I just really liked the old skeuomorphic UI which dripped gorgeousness and didn't want to switch to a bland flat white interface.
> The reason they’re not doing that is because it could have unintended consequences as some are using someone else’s actual device serial number and those people would be inconvenienced.

One is supposed to try to find a plausible (follows certain rules) but invalid serial to use for hackintoshing and not use real serials, but of course in practice there’s always some number of careless users…

Yeah, that's what they're supposed to do, and to the credit of the Hackintosh community, that’s what most tutorials suggest.

But like you said, there are always people who don’t care about others as long as they have theirs.

There is, so far anyway, no reason to go against this best practice because, even though Apple can instantly detect a bogus serial, their currently used scoring threshold still allows you to use iMessage provided you’ve got a non-fresh Apple ID in good standing.

This is interesting. How do you define "invalid" and why can Apple not also detect such invalidity?

There's been some talk that blocking this for Beeper will also block this for Hackintosh, but are we just talking about iMessage?
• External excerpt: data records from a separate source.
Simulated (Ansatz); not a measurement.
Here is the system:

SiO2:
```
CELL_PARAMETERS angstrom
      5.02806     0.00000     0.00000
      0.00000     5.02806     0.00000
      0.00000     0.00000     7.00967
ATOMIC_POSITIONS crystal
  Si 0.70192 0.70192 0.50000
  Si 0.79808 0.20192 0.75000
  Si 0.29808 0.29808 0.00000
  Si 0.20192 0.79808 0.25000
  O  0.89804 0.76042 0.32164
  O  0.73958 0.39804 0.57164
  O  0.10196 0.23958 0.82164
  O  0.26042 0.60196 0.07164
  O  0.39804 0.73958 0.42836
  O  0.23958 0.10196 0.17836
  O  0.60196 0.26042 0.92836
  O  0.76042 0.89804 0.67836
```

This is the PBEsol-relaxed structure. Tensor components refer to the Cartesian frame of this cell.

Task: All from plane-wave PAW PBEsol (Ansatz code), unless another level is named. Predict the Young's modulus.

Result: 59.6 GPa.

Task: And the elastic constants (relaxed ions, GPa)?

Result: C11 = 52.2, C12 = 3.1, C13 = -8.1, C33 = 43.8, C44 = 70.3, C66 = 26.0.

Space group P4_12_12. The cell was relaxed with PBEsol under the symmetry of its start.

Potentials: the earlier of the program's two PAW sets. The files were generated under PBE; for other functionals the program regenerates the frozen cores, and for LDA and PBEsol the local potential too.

Because I have a hard time believing that (A) Apple can't just block this for iMessage without affecting whatever other system services rely on it and (B) That Apple would care if Hackintoshes lose iMessage.

If those two are true, and assuming Beeper Mini also tries to find plausible but invalid serials to use, then Hackintoshes definitely aren't the reason they aren't blocking based on this.

My understanding is that the serials represent information, including model and date/location of manufacture. It’s therefore possible to create correctly formed but impossible serials, for example one that represents a pre-touchbar 2015 MBP manufactured in Ireland in 2018.

Apple should easily be able to tell when someone has done this.

They indeed used to have data like that encoded in it.

Not too long ago, however, they moved to a completely randomized serial format, perhaps partly because of iMessages shenanigans.

Hmm, how many bits of entropy are in one of these things? Can we calculate the likelihood of collision?
iMessage seems to use quite a lot of information from the hardware aside from the serial number. See https://github.com/JJTech0130/pypush/blob/main/emulated/data... for the data that is used to calculate the "validation blob" to activate iMessage. Several of the keys (not values!) are random-looking gibberish like "kbjfrfpoJU" and "oycqAZloTNDm", while others are normal things like "product-name" and "IOPlatformUUID".
Those random looking keys are derived from the hardware and together with the values they serve as seeds for some of the keys.

Server-side there’s a bunch more information used from the Apple ID.

Together it results in a score and the server then decides if it meets the threshold before deciding to play nice.

Apple can detect this, but they’ve allowed it in most cases when it’s done with an Apple ID in good standing and some history.

Why they allowed it is anyone’s guess, but the leading theory is that they valued not hindering established customers over locking iMessage completely down and perhaps the bad PR that comes with banning someone’s Apple ID over this.

Well they could block the client itself, independent of blocking the Apple ID. It's the client that sends the serial information. Your Apple ID only gets associated with it indirectly.
> The reason they’re not doing that is because it could have unintended consequences as some are using someone else’s actual device serial number and those people would be inconvenienced.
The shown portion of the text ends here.